THE prevailing chaotic situation at the Hosea Kutako International Airport (HKIA), our biggest airport and the premier port of entry and departure for visitors to Namibia, cannot be allowed to continue.
HKIA is an embarrassment to Namibia, to say the least. The congested airport is in the first place not fit to be classified as an international airport. It lacks adequate basic facilities, such as toilets, proper restaurants, check-in hall, security screening points, and other amenities that make the journeys of travellers lighter.
Passenger queues forming inside the terminal building are a disgrace and frustrate the large number of leisure and business visitors to the country. The HKIA was designed to handle 250 000 passengers annually but now handles four times that number as the country’s popularity as both a holiday and business destination continues to rise.
In the past few years, Namibia has welcomed major world airlines, such as Qatar Airways, KLM, Ethiopian and Eurowings, while Emirates, Turkish, Kenya Airways and Lufthansa are waiting in the wings.
However, the poor facilities at HKIA remain the biggest threat to the country’s N$15 billion tourism industry and threaten thousands of jobs.

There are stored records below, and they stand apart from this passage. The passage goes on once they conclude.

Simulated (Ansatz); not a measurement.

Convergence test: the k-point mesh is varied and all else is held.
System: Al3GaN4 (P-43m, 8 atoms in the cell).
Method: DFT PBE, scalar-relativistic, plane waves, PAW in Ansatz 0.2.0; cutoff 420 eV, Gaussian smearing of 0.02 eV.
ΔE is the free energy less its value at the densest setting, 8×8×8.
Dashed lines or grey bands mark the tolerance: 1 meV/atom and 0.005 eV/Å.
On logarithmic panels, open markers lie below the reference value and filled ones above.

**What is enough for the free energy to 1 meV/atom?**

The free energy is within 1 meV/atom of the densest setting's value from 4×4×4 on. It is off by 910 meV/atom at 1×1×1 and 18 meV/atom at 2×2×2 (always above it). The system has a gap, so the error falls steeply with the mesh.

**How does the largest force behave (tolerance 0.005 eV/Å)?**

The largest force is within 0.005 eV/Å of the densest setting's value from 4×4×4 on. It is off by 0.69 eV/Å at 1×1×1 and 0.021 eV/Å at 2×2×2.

The chaos at our prime airport has largely been caused by greed among some of the senior officials appointed to oversee the airport’s welfare. Schemes to upgrade the airport have for years been driven by some of these unscrupulous officials’ drive to personally benefit from the lucrative airport tenders.
With the HKIA due for an Universal Security Audit in the next few days, prospects don’t look to bright for the airport to meet the required international security standards before the due date and this may result in the detrimental downgrading of the international airport by ICAO.
Failure by authorities to immediately act on the prevailing chaos at Hosea Kutako International Airport will have devastating consequences, not only for the country’s tourism industry but for the entire economy of the country.
It is therefore imperative that this matter must be treated as top priority and be given the necessary attention in order to rectify the flaws at the airport. Surely, the problems faced by HKIA are not insurmountable for the government to address. There’s need to establish what reasonably needs to be done at the airport to improve the facilities and ease the congestion, as a matter of urgency, before government disburses funds for the project.
The advice of international agencies, such as the World Bank, must also not be ignored. Early this year the World Bank advised Namibia to consider partnering with private investors to manage the Hosea Kutako International Airport to ensure efficiency and minimise using taxpayers’ money for airport upgrades.
Perhaps time has come for government to seriously consider a public-private partnership in the administration of HKIA in order to stem the rot and root out corruption by some unscrupulous officials.
It is time to take decisive decisions on the HKIA for the sake of protecting the country’s economy as well as our international reputation.